'Accelerated’ ETFs Will Double Benchmark Gains, Cap Losses

The firm behind a growing set of exchange-traded funds that cushion losses is offering a new suite of tools for bulls to bet on another stock surge.

Innovator Capital Management will launch four accelerated ETFs on April 1, which will double the gains of the benchmark they track up to a predetermined limit, but only provide a single exposure to the benchmark on the way down.

Unlike traditional leveraged ETFs that are designed as short-term trading vehicles, the Innovator funds may be more suited for long-term investments, since they’re magnified on the upside only and re-balance annually or quarterly. These funds join the firm’s other defined-outcome ETFs, which use options to mimic structured products and currently have about $4 billion in assets.

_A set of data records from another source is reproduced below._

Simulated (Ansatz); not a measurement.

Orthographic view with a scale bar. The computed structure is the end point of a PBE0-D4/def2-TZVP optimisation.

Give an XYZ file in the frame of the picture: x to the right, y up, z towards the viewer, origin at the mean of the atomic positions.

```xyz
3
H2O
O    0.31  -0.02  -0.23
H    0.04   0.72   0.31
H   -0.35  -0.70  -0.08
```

“With valuations elevated, Wall Street strategists are near unanimously forecasting a low to moderate growth environment for domestic large-cap equities in the mid- to long-term,” John Southard, chief investment officer of Innovator ETFs, said in a statement. The new funds “seek to provide the potential to enhance returns in such challenging environments.”

The Innovator U.S. Equity Double Accelerated Return ETF (XDAP) will offer twice the gains of the SPDR S&P 500 ETF Trust (SPY), with single SPY downside exposure over 12 months. Total gains will be capped at about 19.6%, according to estimates from the firm.

Two other new ETFs will also double SPY gains, with one offering a buffer against the first 9% of SPY losses in a year and gains capped at about 11.5%. The other provides a single exposure to SPY on the downside over three months and caps the upside at about 8.1%.